Our decentralized political economy is yielding tremendous gains for the executive who possesses the self confidence to pursue such guidance. The new ‘wise men’ are not found in media, journalism nor academia. Most are discovered, developed in industry or a hybrid mixture. Gone are the days of looking to Yale or Harvard to discover the playing fields for future wise men. Instead, the ‘consensus making’ model that dominates institutions throughout Washington is unfit for molding the kind of minds and people that can survey and craft policy criticism. We are curiously analogous to England in the early 19th century when men like T.E. Lawrence, Henry Rawlinson, Fredrick Roberts, Livingstone, Arthur Conolly, Austen Henry Layered and Cavagnari left Oxford and Cambridge and demonstrated both personal bravery and intellectual responsibility in living in Pakistan and Afghanistan as officers fit to guide and inform Downing Street. Their capacity to endure hardship, learn languages and discern policy and trade craft was astonishing. Today, the United States has such people, but they are not to be found among Washington elite ‘inside the beltway’ cocktail parties. Such people are not formed from inside institutions. They are formed in the field under duress and hardship.

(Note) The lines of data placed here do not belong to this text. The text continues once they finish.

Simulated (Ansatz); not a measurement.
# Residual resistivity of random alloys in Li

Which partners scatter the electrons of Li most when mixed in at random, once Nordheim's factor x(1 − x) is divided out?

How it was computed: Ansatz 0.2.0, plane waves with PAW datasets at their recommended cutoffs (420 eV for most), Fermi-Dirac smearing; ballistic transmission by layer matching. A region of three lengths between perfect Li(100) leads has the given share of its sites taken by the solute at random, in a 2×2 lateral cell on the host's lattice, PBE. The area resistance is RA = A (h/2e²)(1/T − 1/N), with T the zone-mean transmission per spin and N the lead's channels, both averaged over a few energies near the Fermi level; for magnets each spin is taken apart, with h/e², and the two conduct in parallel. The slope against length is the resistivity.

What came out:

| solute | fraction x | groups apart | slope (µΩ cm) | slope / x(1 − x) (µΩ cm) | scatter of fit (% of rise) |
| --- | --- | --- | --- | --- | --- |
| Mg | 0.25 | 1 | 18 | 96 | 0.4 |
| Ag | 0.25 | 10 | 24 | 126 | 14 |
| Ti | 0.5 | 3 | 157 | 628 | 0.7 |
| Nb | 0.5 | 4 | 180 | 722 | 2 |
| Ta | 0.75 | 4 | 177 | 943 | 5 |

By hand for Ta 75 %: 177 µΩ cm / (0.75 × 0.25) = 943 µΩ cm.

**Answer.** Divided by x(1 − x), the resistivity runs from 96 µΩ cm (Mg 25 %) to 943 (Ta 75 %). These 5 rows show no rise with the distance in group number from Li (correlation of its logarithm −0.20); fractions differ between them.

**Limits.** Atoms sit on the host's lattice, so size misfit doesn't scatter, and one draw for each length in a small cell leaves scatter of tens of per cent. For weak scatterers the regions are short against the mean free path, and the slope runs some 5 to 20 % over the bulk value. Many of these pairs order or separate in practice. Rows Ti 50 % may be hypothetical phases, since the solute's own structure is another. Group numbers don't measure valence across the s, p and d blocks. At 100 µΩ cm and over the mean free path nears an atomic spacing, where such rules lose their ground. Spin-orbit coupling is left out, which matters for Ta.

Ann Marlowe and Ralph Peters are contemporary T.E. Lawrence’s. They develop their craft from outside official regimen and gain vision to inform the institutions that shape the minds of both media and Washington officials. Both have spoken about the American failure of our counterinsurgency strategy in Afghanistan, both have made enormous contributions to the craft of COIN (counter-insurgency doctrine) especially regarding how General McCryrstal (now General Petraeus) COIN campaign has been blunted by the failure of the local population to develop indigenous political institutions centralized from Kabul. Both Peters and Marlowe bring fresh insight into the implementation of COIN post McCrystal.
For Peters, Petraeus has reviewed the rules of engagement in hunting down the Haqqani network, further intensified special operations, and has personally affronted both Hamid Karzai and Obama on the political requirement for success: political leadership in Washington, Kabul and Islamabad. Petraeus’ leadership style shows new realism in a region badly in need of clear direction.
Here are the four points that Peters and Marlow in consultation with Petraeus have developed for COIN in our Afpak strategy.
1. Counterinsurgency is not a strategy, its a means, a tactic to engage and centralize political command. How do we get there? Simple: Pick your tribes. Give the Afghans reasons to fight. Stop dreaming of unity governance; we don’t even have such here in America! If you want to win, back your guys and slaughter the enemy.
2. Exploit the existing culture that dominates throughout the region. Stop trying to change the nature of tribal society. Consider what the locals want. Change what you must to achieve what tribal culture desires.
3. Recognize your own limits. All successful COIN tactics recognize intrinsic limitations, especially political. Academic studies on successful COIN suggest that it requires about 15 years! If we are not prepared to go the limit then we pay the political and cultural consequences; this is very damaging in our contemporary world where proliferation and terrorism easily transgress state lines.
4. Only negotiate from a position of strength. This is simple to understand. Annihilate the insurgents first, then negotiate. From a position of strength we can begin to recognize which ally shares our agenda. We must be more cunning than our allies. This ought to inform us as to our success in trying western style governance in Afghanistan. We must be cunning in our analysis of what can work to our advantage in all of Central Asia, but particularly in the Afpak region which is already nuclear, tribal and close to Iran. Its a tinder box ready to explode if we don’t manage our affairs on the ground properly.
Ralph Peters and Ann Marlowe remain hardened COIN critics similar to B.H. Liddel Hart, David Galula, Martin van Creveld and David Kilcullen all revered COIN operators who understand that our immediate future resides in the hands of a few along the Afpak border. If they fail, America will be irrevocably lost.
We are no longer a culture that shapes men for governance from the feeder institutions of Harvard or Yale. This Republic is on the cusp of radical social, political transformation in moving from a command political economy to a completely decentralized political economy. People like Peters and Marlowe reveal that Reagan was right. America’s best years are yet to come.